In the first guest post on I Am Learner, Jim Wynn proposes an epistemological analogy with the Higgs-Boson particle…..
When you look at a book on Amazon it very helpfully tells you about the other books people have looked at who also bought the book you are looking at. However what this misses is how you got to this book and why you are looking at it. You may be looking at a “teach yourself Italian” book because you want to go on holiday to Italy or because you want to go there to do business and in each case the next book will be different. A guide to Rome for the former and how to bribe politicians for the latter, perhaps.
So one piece of knowledge, multiple uses. There is a clear analogy to the Higgs-Boson particle here, so let’s steal the word. Let’s think of learning objectives as knowledge bosons. KBs behave differently in different circumstances and when able to do this they enable multivarious and non-uniformity of usage.
Turning to the brain, we are all different, all unique, because of the way the synapses make contact with each other. They touch each other forming your view of the world and they build your character and develop your unique characteristics. They way they touch affects your journey through all of the knowledge bosons out there. But there is one problem. And it is the Amazon one. If packets of knowledge are only presented to us in one way then we risk only seeing them in that way, in the way the author intended. Like it or not things are presented to us with a hidden purpose, and therefore in learning terms, a hidden pedagogy, and if they are to be different to the tourist or business person then this has somehow to be enabled and rendered explicit.
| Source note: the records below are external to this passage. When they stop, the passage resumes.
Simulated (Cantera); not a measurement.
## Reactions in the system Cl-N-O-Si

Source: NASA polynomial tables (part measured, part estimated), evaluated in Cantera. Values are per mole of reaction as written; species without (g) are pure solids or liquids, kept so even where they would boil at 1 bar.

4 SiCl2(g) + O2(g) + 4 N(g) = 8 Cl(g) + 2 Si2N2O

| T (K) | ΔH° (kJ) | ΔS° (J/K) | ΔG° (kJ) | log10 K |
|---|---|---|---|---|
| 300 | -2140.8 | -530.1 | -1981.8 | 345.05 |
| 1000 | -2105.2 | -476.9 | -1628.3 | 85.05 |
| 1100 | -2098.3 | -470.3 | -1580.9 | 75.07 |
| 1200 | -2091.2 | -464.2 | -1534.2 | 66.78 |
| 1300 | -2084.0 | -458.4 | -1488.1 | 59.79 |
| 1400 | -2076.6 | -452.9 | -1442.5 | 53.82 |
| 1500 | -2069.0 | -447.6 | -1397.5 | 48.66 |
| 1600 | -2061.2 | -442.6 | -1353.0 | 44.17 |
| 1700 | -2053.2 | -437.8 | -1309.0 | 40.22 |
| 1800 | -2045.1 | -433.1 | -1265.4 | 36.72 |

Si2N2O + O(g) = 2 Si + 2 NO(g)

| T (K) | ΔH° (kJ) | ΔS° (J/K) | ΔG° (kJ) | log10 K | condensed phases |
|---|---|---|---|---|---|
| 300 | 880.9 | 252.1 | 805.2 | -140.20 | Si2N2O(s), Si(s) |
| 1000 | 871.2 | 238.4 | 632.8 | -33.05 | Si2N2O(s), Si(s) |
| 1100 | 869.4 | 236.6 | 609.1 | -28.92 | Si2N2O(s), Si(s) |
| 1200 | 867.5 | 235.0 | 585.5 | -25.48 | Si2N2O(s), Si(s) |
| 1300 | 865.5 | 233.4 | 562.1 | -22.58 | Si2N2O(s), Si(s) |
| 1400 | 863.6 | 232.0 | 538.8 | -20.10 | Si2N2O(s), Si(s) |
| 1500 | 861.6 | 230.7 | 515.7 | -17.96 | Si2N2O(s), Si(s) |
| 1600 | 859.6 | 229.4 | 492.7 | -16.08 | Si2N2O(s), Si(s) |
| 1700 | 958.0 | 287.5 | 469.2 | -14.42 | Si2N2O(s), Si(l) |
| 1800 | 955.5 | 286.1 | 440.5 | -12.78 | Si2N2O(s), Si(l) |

I’m convinced that as we become more and more responsible for our own learning then synaptic knowledge bosons have to exist and we will need systems as big as the large hadron collider to find them. On the other hand we need to start tagging learning objects in ways that permit them to be found and used in myriad different ways, and learning management systems have to recognize the journeys learners take and be less prescriptive about where they might wish to go next.